If the Jewish world had more philanthropists like Newt Becker, we would be in much better condition. Not that it was easy to gain his support – in fact he was very inquisitive and he was very tough-minded. I have six pages of notes from a phone call with Newt in October 2005 filled with his questions on what we were doing and suggestions for projects we should undertake. He gave me many names of people to call and I noted “use Newt’s name” by each one of them.

I have an email Newt sent to a colleague, a professional fundraiser, after that call. He said he had made a commitment to IFF “but Edmund needs more than money.” He asked his friend to critique my powerpoint and pointed out a slide that he thought was important and missing. Fortunately, although the presentation needed improvement, Newt said that I was a “serious person.” The commitment he made was the largest individual gift we received in our early years.

We talked once or twice a year and the calls always lasted at least an hour. Newt wanted to know what was going on and when it was something he knew about – like distance learning and web based instruction and local chapters in our case – he shared his experience, made suggestions, and asked to review what we came up with. But he was very generous, and he was a committed funder over the years, and one of the nicest things he ever did was increase his gift by 25% – without being asked – after Madoff and the economic downturn in late 2008. The last time I talked to Newt this fall, in response to a matching challenge, he increased his gift again, this time by 33%.

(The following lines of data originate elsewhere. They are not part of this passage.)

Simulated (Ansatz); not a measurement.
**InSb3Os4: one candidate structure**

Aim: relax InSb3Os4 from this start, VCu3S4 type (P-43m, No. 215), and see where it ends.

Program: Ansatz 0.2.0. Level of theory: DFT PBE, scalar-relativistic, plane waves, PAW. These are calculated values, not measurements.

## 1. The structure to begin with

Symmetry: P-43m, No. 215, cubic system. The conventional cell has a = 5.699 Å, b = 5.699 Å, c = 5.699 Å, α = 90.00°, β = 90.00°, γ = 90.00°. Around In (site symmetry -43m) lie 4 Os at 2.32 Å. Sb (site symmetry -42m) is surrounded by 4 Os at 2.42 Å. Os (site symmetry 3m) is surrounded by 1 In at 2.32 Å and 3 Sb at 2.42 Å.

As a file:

Engaging interfaith families in Jewish life was not a popular funding area in 2005 (it still isn’t popular enough) but I don’t think Newt cared much about what was popular or not. He didn’t hesitate to support our efforts and my notes and emails are replete with his comments that the federations and movements should be doing more.

I didn’t really know Newt personally but I’m fortunate to have gotten to know his daughter-in-law Ann a little more. I’m sure Newt was a loving parent and grandparent because he often spoke to me proudly about his family, and because Ann has often mentioned happy family occasions like her son’s recent Bar Mitzvah. I hope Newt’s family will find comfort in what should be an outpouring of affection and gratitude for the very positive impact he had on our world.
4 January 2012 - Newton, MA

Larry J. Hochberg |
In all my many years of experience in the Jewish community I never encountered as astute or committed person as Newt Becker. We collaborated on many issues but embarking on improving relations between European leaders and Israel was the one which stands out as the most important. The results of his foresight are easy to ascertain and the difference he made by willingly participating in start up efforts is huge. He was as good a mind and as generous a person as I have been involved with. He lived modestly but gave away millions to causes he believed in.

We were close personal friends as well as colleagues. I will miss him dearly in that regard as well.